Occasionally sentimental and occasionally over-reliant on voice-over narration, Mendes has still managed to somewhat turn the gangster film on its head, again imbuing it with a pathos and spirit (seemingly a staple throughout all of his work).

 

3. Revolutionary Road (2008)

Almost ten years after American Beauty, Mendes once again tackled American suburbia with Revolutionary Road, an adaptation of Richard Yates’ book of the same name. On the surface the Whealers (Kate Winslet and Leonardo DiCaprio) are the perfect couple: they are young, fresh, ambitious, and looking to settle into the perfect American family lifestyle, in the perfect picket fenced home.

Under the surface, though, things are not quite right. April is failing at her ambition on becoming an actress, Frank is stuck doing a job he does not want, and both are engaging in affairs – with neither really giving a damn. What gives both of them hope is a spontaneous plan to move to Paris and start again among a new city, culture, and way of life, leaving behind the “hopeless emptiness” of their sterile American lives.

What ensues is a beautiful tension between fear and love. Frank fears losing his chance at promotion but loves his wife, he fears failing in Paris but loves the spontaneity of the idea; April fears having another child but loves her children, she fears for her marriage but also wants to save it. This causes an internal conflict that is constantly playing on their minds resulting in Frank’s decision to stay in America after the persistent opinions from those around him.

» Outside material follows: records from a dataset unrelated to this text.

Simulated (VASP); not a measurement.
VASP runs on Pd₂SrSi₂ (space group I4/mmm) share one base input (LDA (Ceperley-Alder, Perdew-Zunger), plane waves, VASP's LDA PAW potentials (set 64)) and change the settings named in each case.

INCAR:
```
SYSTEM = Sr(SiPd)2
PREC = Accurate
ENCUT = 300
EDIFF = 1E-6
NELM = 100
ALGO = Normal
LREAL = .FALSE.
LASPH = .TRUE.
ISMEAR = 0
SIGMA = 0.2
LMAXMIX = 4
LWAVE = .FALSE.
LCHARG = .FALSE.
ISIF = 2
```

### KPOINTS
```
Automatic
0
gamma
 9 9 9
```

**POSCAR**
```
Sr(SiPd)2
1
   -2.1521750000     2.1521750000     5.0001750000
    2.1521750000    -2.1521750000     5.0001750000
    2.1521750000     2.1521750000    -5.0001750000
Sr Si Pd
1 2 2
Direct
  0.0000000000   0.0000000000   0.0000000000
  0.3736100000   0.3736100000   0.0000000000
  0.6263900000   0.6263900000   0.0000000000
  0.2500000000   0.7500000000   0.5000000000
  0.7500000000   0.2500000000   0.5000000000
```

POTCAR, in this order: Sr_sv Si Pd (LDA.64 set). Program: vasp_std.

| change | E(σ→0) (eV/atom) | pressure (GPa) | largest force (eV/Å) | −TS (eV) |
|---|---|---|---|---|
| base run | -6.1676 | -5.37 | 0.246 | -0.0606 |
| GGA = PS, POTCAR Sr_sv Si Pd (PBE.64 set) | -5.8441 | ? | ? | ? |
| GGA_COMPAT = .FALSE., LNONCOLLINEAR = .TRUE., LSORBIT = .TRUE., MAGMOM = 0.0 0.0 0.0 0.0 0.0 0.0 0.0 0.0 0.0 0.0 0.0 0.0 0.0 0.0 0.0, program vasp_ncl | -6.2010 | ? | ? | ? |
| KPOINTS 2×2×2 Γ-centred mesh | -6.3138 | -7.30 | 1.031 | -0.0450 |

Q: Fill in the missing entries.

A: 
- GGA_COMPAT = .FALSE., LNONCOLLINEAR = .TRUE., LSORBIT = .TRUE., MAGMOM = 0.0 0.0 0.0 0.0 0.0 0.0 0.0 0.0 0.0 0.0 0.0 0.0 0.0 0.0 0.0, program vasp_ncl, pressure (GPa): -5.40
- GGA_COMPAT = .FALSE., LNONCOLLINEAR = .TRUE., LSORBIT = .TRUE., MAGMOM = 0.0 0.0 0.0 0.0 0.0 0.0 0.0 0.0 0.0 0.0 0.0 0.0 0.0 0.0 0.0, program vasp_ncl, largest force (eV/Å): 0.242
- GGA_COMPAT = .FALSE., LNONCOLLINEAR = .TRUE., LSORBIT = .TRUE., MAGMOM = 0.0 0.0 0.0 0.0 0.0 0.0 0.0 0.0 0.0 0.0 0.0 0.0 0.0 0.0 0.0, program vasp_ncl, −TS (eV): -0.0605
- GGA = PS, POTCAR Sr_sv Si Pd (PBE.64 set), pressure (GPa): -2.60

Both of their internal frustrations and external failings to conform and achieve a better, more fruitful lifestyle here portrays the tattered remnants of the American Dream. Set in the 1950s, Mendes carves a critique on the desire to cling to safety and comfort.

 

2. Skyfall (2012)

skyfall-2012

Much like in Spectre, James Bond (again played brilliantly by Daniel Craig) is still reeling the effects of the previous film. After being accidentally shot, Bond uses his presumed death as a means of escaping his espionage lifestyle and replaces it with alcohol and solitude, regret and grievance. As Bond is progressively plagued by past traumas, M (Judi Dench) has to deal with her own wounds as her past is manifested in the elusive Raoul Silva (played menacingly by Javier Bardem) – a facially disfigured cyberterrorist hell-bent on enacting revenge on M, thus scarring the Double O programme altogether. Once again there is a foe to fight and an organisation to save but without the sharpshooting, slick Bond to do it.

Silva (and Bardem) are excellent here whereby his deep rooted connection to M separates him from the usual Bond villain caricature; Silva is not evil for evil’s sake but is driven by past conflict and injustice thus imbuing the role with a sympathetic edge that other Bond villains lack. Silva also, like Bond, lets his past traumas get the better of him as he hesitates when facing M which ultimately underpins his evil motives with a very un-villain like uncertainty.

Bond’s haywire behaviour at the beginning of the film (a trait that never really leaves him in Spectre either) parallels nicely with Silva’s own actions. He is always acting on a knife edge, here, and one push too many could spiral Bond’s trajectory along a similar path to Silva’s. The two are never too far apart which creates a tension that plays out brilliantly throughout Skyfall and marked Mendes’ first entry into the Bond franchise as a fresh and intelligent piece of storytelling.

The best Bond film? Arguably.

 

1. American Beauty (1999)

Mendes’ debut feature saw him win five Oscars (including Best Picture and Best Director) at the Academy Awards making his narrow miss this year seem less of a blow. The film is a beautiful synergy of ensemble cast, smart narrative devices, and a balance of humour and tragedy. It is Mendes’ first critique of American suburban life, choosing here to leave no one out of view: the surplus worker, the ambitious housewife (Annette Bening), the discontented daughter (Thora Birch), the abusive father (Chris Cooper), the nihilistic son (Wes Bentley).

Despite the facade of rose bushes, Lynch-esque picket fences, and automatic garages, everyone and everything is in breakdown by trying to live up to the life they all believe they should be living. Only Lester Burnham (played magnificently by Kevin Spacey) is privy to it – “in a way, I am dead already” he proclaims.

American Beauty follows Lester’s realisation as he, under the influence of pot and the adrenaline of quitting his job, starts to live life on his own terms. This is the films first beauty: Lester’s “no shits given” attitude to life that breaks the usual suburban mould. The second lies in his daughter’s best friend whose cheerleader antics and flirtatious behaviour take hold of Lester and is the driving force that sparks the revitalisation of Lester’s love for life (despite how delusional and disturbing it all is).

The third, and possibly truest, comes from Ricky Fitts’ observation of the world around him. Mostly an array of absurd, voyeuristic video recordings of his neighbours but occasionally beautiful videos of plastic bags floating in the wind (or the beauty of everyday life), Ricky’s odd and sometimes crazy reflection of the world culminates in his relationship with Jane Burnham – her only respite from her own sense of hopeless emptiness.

A triumph in storytelling, Mendes marked his prowess from the very start and kick-started his eclectic filmmaking career in brave and ambitious style.